The ECM Inspector

Regardless on the way the Extended Confusion Matrix (ECM) has been created, you might want to review it and get some information from it. The ECM Inspector is not a standalone application, but can be invoked from several BF++ Toys, by pressing the "ECM View/Metrics..." button. It looks like the following one:

The left side is populated with five different matrices. In each of them on the first rows there are the asked (desired) symbols, whereas on the first column there are the classified (actual) ones. Other rows/columns might be present in each representation.

The matrices are, from top to down:

the Extended Confusion Matrix, in which each elements represents the number of times a combination of asked/classified symbols occurred. The last column (ASKED) represents the sum of all the element of each row (how many time a logical symbol was asked), while the last row represents the sum of all the element of each column (how many times a symbol was classified as such);
the Probability Matrix, which represents the probability (expressed in percentage) for each element of the whole matrix of the ECM to occur;
the Performance Matrix, which represents the probability (expressed in percentage) for each element of each single row of the ECM to occur;
the Extended Overtime Matrix, which represents the costs associated to the recovery of errors (see Bianchi et al. 2007);
the Misclassification Probability Matrix, similar to the Performance Matrix, but relative to file errors only (main diagonal elements are set to zero).

On the right side, instead, there are three groupboxes and two buttons which allow to store into a file or copy to the clipboard the ECM. The three groupboxes are:

1) The Metrics groupbox includes several metrics (computed from the ECM) commonly used in the BCI research field: accuracy, error rate, Information Transfer Rate (ITR), Equivocation and Cohen's Kappa coefficient.

2) The Efficiency Metrics groupbox indicates the Efficiency and other useful parameters (e.g. SuperTax Vector) and settings for its computation (see Bianchi et al. 2007).

3) The Reliability test group, instead, provides a statistical validation of the performances of the classifiers, by comparing the classification accuracies of each symbol against the chance.
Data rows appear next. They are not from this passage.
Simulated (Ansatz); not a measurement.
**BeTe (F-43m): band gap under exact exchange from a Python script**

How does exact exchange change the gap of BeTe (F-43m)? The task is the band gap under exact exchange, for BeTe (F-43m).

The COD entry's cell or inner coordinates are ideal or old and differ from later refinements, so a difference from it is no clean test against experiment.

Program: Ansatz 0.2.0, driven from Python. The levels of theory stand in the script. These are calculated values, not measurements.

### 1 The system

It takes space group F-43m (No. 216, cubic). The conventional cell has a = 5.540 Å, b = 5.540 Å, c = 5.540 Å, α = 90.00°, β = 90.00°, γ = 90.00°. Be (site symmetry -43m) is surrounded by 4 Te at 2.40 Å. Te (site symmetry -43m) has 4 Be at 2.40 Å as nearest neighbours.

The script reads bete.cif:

The chi-square is a statistical test that is commonly used to evaluate how much the observed distribution of data differs from the expected one, or, in other words, to test the null hypothesis, that states that there is not a significant difference between the observed and the expected results. In our specific case we want to test if the results of a classification are significatively different from the chance level, in order to have an information on the robustness of the achieved accuracy. A statistical evaluation of classification results would suggest us how much we can trust them and is very important for the assessment of mental states.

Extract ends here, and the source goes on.